An unexpected test of the need of this section came before it was completed. Early in 1885 the government realized too late that serious trouble was brewing among the half-breeds and Indians of the North-West. Unless troops could be sent in before the grass grew, Riel would have thousands of Indians on the war-path, and a long and bloody contest and a serious setback to the West would be inevitable. The railway was far from complete, with a hundred and twenty miles of gaps unfilled, and the government considered it impossible to get the troops in in time. But Van Horne, who had had much experience in handling troops in the Civil War, did not have that word in his vocabulary, and astonished the authorities by offering to take men from Kingston or Quebec to Qu'Appelle in ten days. Part of the gaps were bridged by temporary rails laid on ice and snow, only ninety miles being uncompleted by spring. In one stretch the men were marched across the ice to save a long detour. Through the rest they were carried, covered with furs and straw, in contractors' sleighs along the tote-roads from one camp to the next. In four days from leaving Kingston the first troops landed at Winnipeg; and though the revolt was not prevented, it was speedily crushed. There was no longer any question about the value of the north shore link, and the opposition to the Canadian Pacific fell from that hour. It was even suggested that the company should build a statue to Louis Riel. As for the government, it could well claim that its persistence in pushing through this part of the road nearly offset its red-tape carelessness in permitting the rebellion to come to a head.

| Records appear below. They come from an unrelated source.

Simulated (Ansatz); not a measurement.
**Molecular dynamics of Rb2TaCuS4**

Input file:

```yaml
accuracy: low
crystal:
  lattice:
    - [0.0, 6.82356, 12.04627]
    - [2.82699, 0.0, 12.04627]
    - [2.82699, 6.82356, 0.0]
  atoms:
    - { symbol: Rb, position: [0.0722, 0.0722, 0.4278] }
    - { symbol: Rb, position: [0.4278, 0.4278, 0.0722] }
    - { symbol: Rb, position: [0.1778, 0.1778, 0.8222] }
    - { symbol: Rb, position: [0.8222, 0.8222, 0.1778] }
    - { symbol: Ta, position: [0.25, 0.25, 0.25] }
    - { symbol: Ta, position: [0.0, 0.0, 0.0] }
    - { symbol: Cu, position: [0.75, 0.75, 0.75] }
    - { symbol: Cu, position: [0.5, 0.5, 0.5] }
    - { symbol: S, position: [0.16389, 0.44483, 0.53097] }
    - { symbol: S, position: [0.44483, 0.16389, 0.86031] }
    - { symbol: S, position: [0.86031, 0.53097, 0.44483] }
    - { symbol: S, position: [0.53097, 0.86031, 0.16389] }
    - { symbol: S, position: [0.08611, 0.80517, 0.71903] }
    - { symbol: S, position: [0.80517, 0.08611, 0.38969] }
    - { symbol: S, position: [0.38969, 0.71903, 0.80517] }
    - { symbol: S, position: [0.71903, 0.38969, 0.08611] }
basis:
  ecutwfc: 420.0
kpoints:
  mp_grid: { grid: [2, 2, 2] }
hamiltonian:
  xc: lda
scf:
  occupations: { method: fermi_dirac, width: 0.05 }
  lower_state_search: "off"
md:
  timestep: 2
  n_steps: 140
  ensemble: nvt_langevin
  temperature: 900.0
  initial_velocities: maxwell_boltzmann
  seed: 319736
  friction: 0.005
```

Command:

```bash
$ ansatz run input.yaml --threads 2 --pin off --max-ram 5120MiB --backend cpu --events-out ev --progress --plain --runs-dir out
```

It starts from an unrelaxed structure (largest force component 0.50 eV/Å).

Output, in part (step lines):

Meanwhile, the government section between Port Arthur, or rather Fort William, and Winnipeg had been taken over by the company in 1883, though not entirely completed. Two years later the thousands of Chinese navvies working on the difficult Kamloops-Port Moody section finished their task, and the government work was done. The only gap remaining lay in the Gold Range, and here in the Eagle Pass, at Craigellachie, on November 7, 1885, the eastward and westward track-layers met. It was only a year or so before that the Northern Pacific had celebrated the driving of the last golden spike by an excursion which cost the company a third of a million, and heralded the bankruptcy of the road. There was no banquet and no golden spike for the last rail in the Canadian Pacific. William Van Horne had announced that 'the last spike would be just as good an iron spike as any on the road,' and had it not been that Donald A. Smith happened along in time to drive the spike home, it would have been hammered in by the navvy on the job. Six months later the first passenger train went through from Montreal to Vancouver. The longest railway in the world was open from coast to coast, five years before the end of the time required by the original contract.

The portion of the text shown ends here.